Bazbaz Development’s plan for a 48-story tower in Wynwood, the area’s tallest ever planned building, struck out in front of a Miami review board.
The Wynwood Design Review Committee voted against the proposal after a roughly two-hour discussion this week. The committee’s vote isn’t final but merely a recommendation.
Sonny Bazbaz’s eponymously named firm wants to build the 544-unit apartment building on a 1.5-acre assemblage at 2110, 2118 and 2134 North Miami Avenue, as well as 2101, 2129 and 2135 Northwest Miami Court in Miami.
The Live Local Act, a state legislation approved last year and tweaked this year, allows developers wiggle room on site and neighborhood zoning restrictions as long as at least 40 percent of the units are designated as affordable or workforce housing for tenants earning no more than 120 percent of the area median income. These apartments have to stay at below-market rents for at least 30 years.

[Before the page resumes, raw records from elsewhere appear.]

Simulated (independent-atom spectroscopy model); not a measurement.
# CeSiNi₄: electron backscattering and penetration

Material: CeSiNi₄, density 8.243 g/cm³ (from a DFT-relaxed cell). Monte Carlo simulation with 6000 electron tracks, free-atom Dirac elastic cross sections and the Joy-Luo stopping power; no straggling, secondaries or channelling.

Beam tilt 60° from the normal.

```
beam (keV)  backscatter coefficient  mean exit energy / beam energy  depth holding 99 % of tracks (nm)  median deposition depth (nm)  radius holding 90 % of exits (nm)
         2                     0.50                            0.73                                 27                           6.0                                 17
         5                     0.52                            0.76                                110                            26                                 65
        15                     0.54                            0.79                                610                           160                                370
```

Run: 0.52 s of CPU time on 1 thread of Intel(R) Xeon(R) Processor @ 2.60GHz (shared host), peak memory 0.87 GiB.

Bazbaz’s project marks the first Live Local Act proposal for Wynwood to go in front of the design review committee for a vote. Wynwood buildings are limited to 12 stories, a threshold reached after a yearslong effort to hammer out the neighborhood’s zoning code in a way that preserves the former warehouse district’s character.
But Bazbaz’s project isn’t the only Wynwood proposal under the state affordable housing legislation. In total, six Live Local Act projects have been filed for Wynwood, according to city staff members.
That’s why review committee members said during their meeting that their vote on Bazbaz’s project essentially sets a precedent for future proposed Live Local Act projects in Wynwood, and ultimately for the neighborhood’s changing character.
Under Live Local, the committee’s hands are tied on the project’s height and size in general. But members took issue with various aspects of the tower’s design and its scale just on the first few levels, including of the garage podium.
After several committee members commented on the tower’s “efficient” design, committee member Shamim Ahmadzadegan chimed in.
“I want to call it efficient as a euphemism for too simplistic. It’s a box on top of a slender box. We feel like it’s probably overly simplistic. I might use the term unremarkable,” he said at the meeting on Tuesday. “Wynwood is never simplistic and unremarkable.”
Committee member Amanda Hertzler echoed her colleagues on the dais in saying that the tower is “beautiful,” but the design doesn’t fit in Wynwood.
“It’s a glass tower. It does not represent the authenticity of Wynwood architecture. This is not a Wynwood project,” she said. “When you look at the massing of the project, it does not fit within the scale of what we have expected from architects and designers coming in front of the board.”
Among the concerns committee members raised: The ground-floor retail space is encased in glass, which is contrary to Wynwood’s creative façades, traditionally adorned with murals, that attract pedestrians. A pedestrian paseo is devoid of retail, art or anything else that could activate it. Also, some on the board called for a redesign of bristle-like spires jutting out from the tower’s rooftop.
Much of the discussion focused on the garage, which would be screened with artwork by American contemporary artist Bisco Smith. Committee members took issue with the art’s black and white color scheme and the artwork being uniform on all sides of the building.
“It’s like a one-note symphony. It’s hard to keep people’s interest if you are playing the same note over and over again,” committee member Marc Coleman said, adding that much of the art on Wynwood’s buildings has had a gray palette. “This is Wynwood and it’s the place to take risks. I would like to see more variety, more color introduced.”
Architect Raymond Fort of Arquitectonica, the project’s designer, countered some of the comments by pointing out that a portion of the garage mural drips down to create columns along the street-level retail, giving it variety from the glass-encased storefronts.
“The dynamic aspects of those columns when you experience them at ground level will be lost on people,” Coleman responded. “I strongly encourage you to put some art on the ground floor. That’s what created Wynwood.”
Committee member Jordan Trachtenberg argued that it’s difficult for him to vote on the project prior to a workshop. Such a workshop among architects and planners would address whether Live Local threatens to turn Wynwood into an extension of the nearby areas of Midtown Miami and Edgewater, both home to high-rises. The workshop also would allow planners to unite Wynwood’s mid-rise look and design standards with the Live Local Act.
“There has to be kind of a middle ground to make this work,” he said.
The project essentially marks the end of “Wynwood 2.0,” or the neighborhood’s current development regulations, and the start of “Edgewater West,” Trachtenberg said.
Bazbaz’s representatives declined the option to withdraw their application and chose to continue through the process with the Wynwood Design Review Committee’s recommendation of denial. Next, the project heads to the Urban Development Review Committee, which also only has power to recommend but not to make a final decision.
Ultimately, city planning staff make the final decision, taking into account the committees’ recommendations and working with the developer to tweak the tower’s design based on those recommendations.